October 2010 has witnessed the re-assignment and retirement of two major software figures, Twitter’s CEO Evan Williams and Microsoft’s chief software architect Ray Ozzie, respectively. The transition for the men is a marker for a larger transition for tech companies in general. In Twitter’s case, it is purposefully shedding its start up veneer and attempting to make a go of it as an official business, with actual profits. In Microsoft’s case, the company is growing beyond its roots as a provider of utilitarian software into a kind of virtual utility in of itself.
A recent New York times article revealed that Microsoft negotiated with the city of New York to allow agencies to purchase only the individual programs of its software suite that it needed, rather than the entire package. In addition to placing a renewed emphasis on cloud computing, Microsoft is entering a kind of grand retirement phase of innovation, having mapped out the course for all the younger tech companies that wish to follow in its footsteps.

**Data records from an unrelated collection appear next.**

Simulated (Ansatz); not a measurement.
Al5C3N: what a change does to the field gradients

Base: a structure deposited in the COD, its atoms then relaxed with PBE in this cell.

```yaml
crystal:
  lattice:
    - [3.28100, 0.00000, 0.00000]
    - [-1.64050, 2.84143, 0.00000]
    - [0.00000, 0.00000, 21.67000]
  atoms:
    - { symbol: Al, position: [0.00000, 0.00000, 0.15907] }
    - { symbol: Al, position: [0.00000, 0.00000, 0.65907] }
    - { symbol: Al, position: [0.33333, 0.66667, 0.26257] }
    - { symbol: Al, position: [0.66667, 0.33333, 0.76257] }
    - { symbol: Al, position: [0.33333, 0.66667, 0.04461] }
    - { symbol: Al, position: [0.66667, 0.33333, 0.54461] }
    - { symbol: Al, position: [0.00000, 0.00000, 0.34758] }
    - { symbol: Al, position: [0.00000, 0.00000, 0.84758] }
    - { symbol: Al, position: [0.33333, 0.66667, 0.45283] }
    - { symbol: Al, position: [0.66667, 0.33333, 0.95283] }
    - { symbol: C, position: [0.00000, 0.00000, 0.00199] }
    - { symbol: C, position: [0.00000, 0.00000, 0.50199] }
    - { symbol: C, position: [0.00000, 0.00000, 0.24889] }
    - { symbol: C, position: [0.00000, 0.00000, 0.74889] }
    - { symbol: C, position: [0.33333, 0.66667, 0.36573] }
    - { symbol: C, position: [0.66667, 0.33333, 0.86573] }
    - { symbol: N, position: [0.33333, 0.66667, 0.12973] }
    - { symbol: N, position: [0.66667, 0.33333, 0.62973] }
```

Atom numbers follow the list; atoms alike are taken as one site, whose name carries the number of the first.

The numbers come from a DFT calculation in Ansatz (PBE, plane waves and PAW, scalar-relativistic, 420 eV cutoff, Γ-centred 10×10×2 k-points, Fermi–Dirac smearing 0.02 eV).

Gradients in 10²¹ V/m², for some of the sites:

First, there’s the scrappy start-up period in the garage, followed by several years of dogged survival and mounting insider prestige, eclipsed at last by critical mass acceptance that rockets the company into the searingly bright international eye. And then, a team of highly intelligent business analysts marches in and puts a lid on the raw innovative spark, with plans to use it as a display item in the corporate corridor of the new HQ. Years of Profit and Loss statements blanket the conference table, eventually pushing the innovative types back out into the corridor, where they are crowded out by much faster, younger, and lower paid versions of themselves. Finding themselves redundant, innovators like Ray Ozzie graduate into the cloud, to be dispersed as needed across an unbounded network.
What does this somewhat romanticized vision foretell for Twitter and its contemporaries? With a major movie having already been made about Facebook, the lifecycle may be much speedier, and may not end in a golden immortal halo of SaaS. Microsoft started off by making money by selling products, and gradually parlayed that into even greater commercial success, dominating the market with its ubiquitous spread sheets and word processing programs. Facebook and Twitter, on the other hand, make money primarily by selling information. In of itself, information is not a quantity that can be owned forever. These sites are valuable because of ‘who they know.’ Should a rival website or service manage in another fifteen years time to scoop the new generation by offering a service that isn’t ‘Your Father’s Facebook,’ the relevance of those sites will be limited to a group of older users.
Of course, this presupposes that Facebook and Twitter don’t suddenly start inventing new services to strengthen their product base. Technology users in general seem to be graduating from relying primarily on text to relying on complex graphics, or data visualization, for their information. The trend is subtle but persuasive, and as we have documented on this blog, is encouraged by the de facto reality of parsing information in an age of instant search results and compressed virtual real estate. Essentially, our attention spans have not gotten shorter, but our resources are becoming constrained. Time, always in short supply, has become so hyper-defined and regulated that the idea of lazily exploring anything is now the single most identifiable relic of a bygone era.
Indeed, having a service that can generate complex visual displays of data to instantly communicate concepts that would have taken days of tedious text-only reading may be the next step in human intellectual development. This type of communication would encourage verbal discourse among collaborative participants and the creation of even more highly complex charts and graphs. It would allow people to keep setting a faster pace for themselves without ditching in-depth thought.
Perhaps by 2075 fond data graphs of Microsoft (represented by a line-drawn Bill Gates clicking through a hilariously antiquated PowerPoint presentation) will be used to commemorate the anniversary of the first great technological behemoth. Will we still be updating our statuses and tweeting our thoughts, or we will have by then collectively retired into an ephemeral cloud of stored data, allowing us to remain young forever?